5.5 Reflections
Given any unit vector a, we can create the unitary operator Ref a, which reflects any other unit vector b around a. Geometrically, this is done by dropping a line from the tip of b that hits the body of a in a right angle and continuing the line the same distance further to a point b' . Then b' likewise lies on the unit sphere of the Hilbert space. The operation mapping b to b' preserves the unit sphere and is its own inverse, so it is unitary. In geometrical terms, the point on the body of a is the projection of b onto a and is given by a' = a$\langle$a, b$\rangle$. Thus, b' = b − 2(b − a$\langle$a, b$\rangle$) = (2Pa − I)b
where Pa is the operator doing the projection: for all b, $P_ab$ = a$\langle$a, b$\rangle$.
Question: I don't understand why b' = b − 2(b − a$\langle$a, b$\rangle$) = (2Pa − I)b?
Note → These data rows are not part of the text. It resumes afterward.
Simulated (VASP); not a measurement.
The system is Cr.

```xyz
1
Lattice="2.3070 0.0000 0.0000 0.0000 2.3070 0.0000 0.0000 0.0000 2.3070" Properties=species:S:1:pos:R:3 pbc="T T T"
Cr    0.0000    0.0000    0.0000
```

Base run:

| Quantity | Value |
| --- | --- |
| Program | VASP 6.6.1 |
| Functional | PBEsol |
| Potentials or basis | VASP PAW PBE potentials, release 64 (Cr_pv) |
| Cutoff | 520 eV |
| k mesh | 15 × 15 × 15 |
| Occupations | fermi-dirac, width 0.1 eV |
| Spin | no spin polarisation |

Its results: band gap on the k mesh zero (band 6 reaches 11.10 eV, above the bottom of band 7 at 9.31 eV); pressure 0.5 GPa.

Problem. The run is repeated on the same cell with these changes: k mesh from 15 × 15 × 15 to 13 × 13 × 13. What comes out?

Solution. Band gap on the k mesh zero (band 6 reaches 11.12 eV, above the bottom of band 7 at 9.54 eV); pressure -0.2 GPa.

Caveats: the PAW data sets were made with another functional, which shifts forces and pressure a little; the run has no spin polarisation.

If you break up $b$ into two components, one along the vector $a$ and the other orthogonal to $a$, we can then write $b$ as
$$ b \;\; = \;\; \underbrace{\left (b - \langle b,a\rangle a\right )}_{\perp} + \underbrace{\langle b,a\rangle a}_{||}. $$
Now notice that $b'$ is obtained by reflecting the part of $b$ which is perpendicular to $a$, hence we get that
\begin{eqnarray*} b' & = & -\left (b - \langle b,a\rangle a\right ) + \langle b,a\rangle a \\ & = & -b + \langle b,a\rangle a+ \langle b,a\rangle a \\ & = & -b + 2\langle b,a\rangle a \\ & = & b - 2b + 2\langle b,a\rangle a \\ & = & b - 2\left (b - \langle b,a\rangle a\right ). \end{eqnarray*}
We get the identity by acknowledging that $P_ab = \langle b, a\rangle a$ and seeing that \begin{eqnarray*} b' & = & b - 2\left (b - \langle b,a\rangle a\right ) \\ & = & b - 2b + 2P_ab \\ & = & 2P_ab - b \\ & = & (2P_a - I)b \end{eqnarray*}
where we factor out $b$ and $I$ is the identity matrix/mapping.